That became clear this summer when Eastern Washington blazes consumed roughly one- half-million acres of shrub-steppe habitat critical to species from amphibians to mule deer from Yakima north to Brewster and the Colville Indian Reservation.
Fires killed half of the remaining Columbia Basin pygmy rabbits.
Primary recovery areas for endangered pygmy rabbits were devastated in the Sagebrush Flat Wildlife Area of Douglas County.
Fires also burned prime habitats for the short-eared owls, sage thrashers, sagebrush sparrows, loggerhead shrikes, sagebrush lizards, pygmy short-horned lizards, jackrabbits, Washington ground squirrels, badgers and the recently reintroduced pronghorns.
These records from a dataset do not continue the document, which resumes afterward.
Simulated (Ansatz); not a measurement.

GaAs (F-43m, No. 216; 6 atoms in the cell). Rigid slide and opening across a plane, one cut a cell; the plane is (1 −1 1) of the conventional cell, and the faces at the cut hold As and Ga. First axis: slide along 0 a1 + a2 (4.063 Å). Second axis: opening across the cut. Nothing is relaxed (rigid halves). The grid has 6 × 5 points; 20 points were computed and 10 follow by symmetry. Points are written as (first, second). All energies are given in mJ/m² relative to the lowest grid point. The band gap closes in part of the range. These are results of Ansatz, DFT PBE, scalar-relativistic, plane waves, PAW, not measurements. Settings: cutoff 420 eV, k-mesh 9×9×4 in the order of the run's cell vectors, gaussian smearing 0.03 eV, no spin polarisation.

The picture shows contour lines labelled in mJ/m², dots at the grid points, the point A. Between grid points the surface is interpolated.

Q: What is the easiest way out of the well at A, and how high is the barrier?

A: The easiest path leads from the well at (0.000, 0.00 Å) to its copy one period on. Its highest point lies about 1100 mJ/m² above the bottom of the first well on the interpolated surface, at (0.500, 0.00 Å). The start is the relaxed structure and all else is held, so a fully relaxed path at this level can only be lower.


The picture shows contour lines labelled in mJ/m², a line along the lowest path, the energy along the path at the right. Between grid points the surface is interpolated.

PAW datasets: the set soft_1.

Greater sage-grouse, a state-listed threatened species, took a particularly hard hit. While the damage isn’t clear yet, it’s possible half of the state’s approximate 700 sage-grouse also died this summer, Downes said.
The WDFW commission is considering whether to upgrade the sage-grouse listing status.
At the same time, agricultural and housing developments have fractured shrub-steppe habitats.
All of this gives the video – some of which was filmed during the fires – more urgency.
“I believe this will be a valuable tool for outreach on Washington’s shrub-steppe, and the need for continued collaboration between agencies, organizations and communities to protect and restore it,” CNW’s spokesman Chase Gunnell said in an email.
Because of the vastness and interconnectedness of the habitat, conservation requires landowners, government agencies, tribes and individuals to all work together.
While that can be an overwhelming task, Downes emphasizes the importance of all kinds of help, including pulling weeds and replanting burned areas, no matter how small.
“Even the stuff that is 100 feet wide in between crop circles, sometimes that’s how animals get to the big patches back and forth,” he said. “We need the all-hands-on-deck approach right now.”